March 22, 2017   ·   0 Comments

By Brock Weir

A public persona honed on reality TV is one of the biggest “misconceptions” about Kevin O’Leary, says the leadership candidate – but, if his celebrity can mix with business and politics to “kick [Justin Trudeau]’s ass,” that is a bonus.
Mr. O’Leary, one of the frontrunners in the race to replace Stephen Harper as permanent leader of the Conservative Party of Canada, referenced this “apparently important cocktail of celebrity, business and politics” as a winning formula during a campaign stop in Newmarket-Aurora on Monday night at Madsen’s Greenhouse in Newmarket.

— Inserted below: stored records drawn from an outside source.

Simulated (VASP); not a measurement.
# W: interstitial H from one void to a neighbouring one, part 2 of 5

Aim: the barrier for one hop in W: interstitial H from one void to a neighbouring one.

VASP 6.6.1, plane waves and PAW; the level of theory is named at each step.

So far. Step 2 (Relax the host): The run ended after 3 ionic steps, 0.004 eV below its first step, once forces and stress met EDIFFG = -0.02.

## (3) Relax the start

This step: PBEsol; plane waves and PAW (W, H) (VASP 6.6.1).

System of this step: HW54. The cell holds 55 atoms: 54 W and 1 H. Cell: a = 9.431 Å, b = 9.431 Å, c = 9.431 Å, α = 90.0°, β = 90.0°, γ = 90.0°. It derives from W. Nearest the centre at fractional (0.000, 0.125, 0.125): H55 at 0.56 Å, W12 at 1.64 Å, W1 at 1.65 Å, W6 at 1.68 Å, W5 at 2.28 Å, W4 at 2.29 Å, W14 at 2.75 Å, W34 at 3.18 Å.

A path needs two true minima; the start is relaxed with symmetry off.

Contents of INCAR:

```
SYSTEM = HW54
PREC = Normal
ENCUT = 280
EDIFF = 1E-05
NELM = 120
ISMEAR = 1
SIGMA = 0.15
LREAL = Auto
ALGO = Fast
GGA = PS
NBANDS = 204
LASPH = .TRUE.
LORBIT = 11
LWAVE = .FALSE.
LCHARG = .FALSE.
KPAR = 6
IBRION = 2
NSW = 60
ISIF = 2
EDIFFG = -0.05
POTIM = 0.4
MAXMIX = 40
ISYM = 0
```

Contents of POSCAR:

Speaking to The Auroran after addressing a packed crowd of supporters, skeptics, and curious Conservative party members, he said telling the truth is key to harnessing the power of his millions of followers on social media and turning it into engagement and action in a very crowded leadership race.
“What is amazing is it goes to telling the truth; social media is not a press release, it is a dialogue between two human beings, one at a time,” says Mr. O’Leary. “Yes, you reach millions, but you’re having a dialogue with an individual person and they either trust you or they don’t. I have built this relationship up over 12 years. It’s a massive following and my attitude is: Don’t lie to them. The first time you lie to someone you lose 50 per cent of your equity for the rest of your life. Just tell them the truth. Sometimes they don’t like it, but it is the truth.”
This amassing of millions of followers over the 12 years is thanks in no small part to his role as a media personality both on the CBC here at home and on other networks abroad. Asked what the biggest misconception is about him during this campaign, Mr. O’Leary says it comes down to his TV persona versus the message he presents directly to the people.
“I have done close to 10,000 hours of television all around the world with five different networks and there is a difference between reality TV and policy,” he says. “I think, over time, you have only got 130,000 people deciding on this leadership race and I have to talk to them.”
Having 14 candidates in the Conservative race is an “extraordinary outcome” in Canadian politics, he says, but at the end of the day, for party members, it all comes down to who can beat Prime Minister Justin Trudeau in the polls in the 2019 Federal Election.
“You have to think, what political weaponry do you need now to beat someone that,” says O’Leary of Trudeau. “Many people think he is unbeatable for a second mandate; I don’t. I think I can really give that guy a very tough run. He and his cabinet would be accountable because I can actually read what they do and interpret it to the Canadian people. I think I am in good stead with the people.”
Indeed, during his campaign stop, he repeatedly said he was going to make life a “living hell” for Mr. Trudeau should he win the Conservative leadership race. What constitutes a “living hell” for the Prime Minister? Mr. O’Leary tells The Auroran that means “getting him to tell the truth.”
“He actually doesn’t know what that is,” claims O’Leary. “He’s a terrible manager. I am going to have some fun with him.”
“I am going to ask him things like –,” O’Leary adds, before trailing off for a moment as if in thought, “I’ll wait. I am getting ready to engage him on behalf of the Canadian people. He needs a lot of adult supervision.”
As he criss-crosses the country, he says the primary concern he hears in rural communities is, “jobs, jobs, jobs, jobs, jobs, jobs, jobs, jobs, jobs,” particularly when it comes to young people, even those who have post-secondary degrees, still living on the farm. To this end, Mr. O’Leary says a party can’t win a majority mandate without the support of voters aged 18 to 35 and the person to do that, he says, is him.
“I am just going to twist the knife on jobs,” he says. “That is all I have to do. Justin Trudeau is actually going to elect Kevin O’Leary. He just has to keep doing what he is doing. Those kids have no jobs. He lied to them. He broke that trust. Sunny ways? Bullshit.”
During his campaign stop, Mr. O’Leary faced a number of questions including his plans for the CBC.
He says he would “probably cut” the CBC outside of news both on CBC News Network and Radio Canada. The rest? They should “do PBS” with pledge drives.
He was also questioned on his residency, as well as his stance on “Canadian values,” a primary platform plank of leadership rival Kellie Leitch.
“The deal is this: you come to Canada, you want to raise your family here, and you want to work and build your business, build your family just like mine did, you have to live by the laws of our country,” he said.